Is it better to take a short term loan with higher rates, or a long term loan with lower monthly payments?
It depends on the total interest paid for each loan option and whether the monthly payments are affordable for your budget. Ultimately, you want to pay the least amount of interest over the course of the loan, but it's important to choose a repayment plan that you can afford.
Is a personal loan better than using a credit card and if so, why?
There are pros and cons to both, and it really comes down to the loan purpose and whether you want to pay off the debt quickly or have the ability to borrow repeatedly over a period of time. Personal loans are better for long-term financing for a one-time financial need. You have a fixed interest rate, a fixed monthly payment, and a fixed repayment period but once you've repaid the loan you have to reapply for additional financing.
With a credit card, you can borrow money repeatedly as long as you stick to the repayment terms and you have available credit. Your interest rate can change. Your monthly payment can change based on your balance and your repayment period is based on your monthly payment. You have more flexibility with repaying a credit card balance, but that could lead to long-term debt if you're not careful.

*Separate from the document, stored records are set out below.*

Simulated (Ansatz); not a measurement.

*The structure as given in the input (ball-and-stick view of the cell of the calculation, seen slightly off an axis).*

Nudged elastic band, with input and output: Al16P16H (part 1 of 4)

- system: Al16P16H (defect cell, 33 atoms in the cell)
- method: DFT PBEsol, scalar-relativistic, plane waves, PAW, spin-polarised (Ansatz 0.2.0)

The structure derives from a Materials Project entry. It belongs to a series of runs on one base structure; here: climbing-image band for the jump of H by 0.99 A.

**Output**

When should you avoid taking out a personal loan?
You should avoid taking out a loan if you're having financial trouble and you can't afford to make your current payments. You should also avoid taking out a personal loan if you're getting ready to apply for a car loan or mortgage. Adding new debts could make it harder to get approved for major loans.
How often should you make repayments on a personal loan and is it worth trying to pay off your loan early?
You should definitely make your monthly payments on time. Paying extra can allow you to pay off your loan early and save on interest. Make sure there's no penalty for early payment. If there is, weigh the penalty against the interest savings. If you're saving a significant amount of interest, paying the penalty may be worth it.
What are the risks involved with payday loans?
The biggest risk involved with payday loans is getting stuck in a cycle of repeating payday loans. Most payday loan borrowers don't have the budget to handle paying such a large lump sum at once, so they borrow repeatedly—either the same loan or take out new ones. If a borrower doesn't have enough money in their checking account to cover the loan payment, it can lead to overdraft charges and a negative bank balance on top of owing the payday loan.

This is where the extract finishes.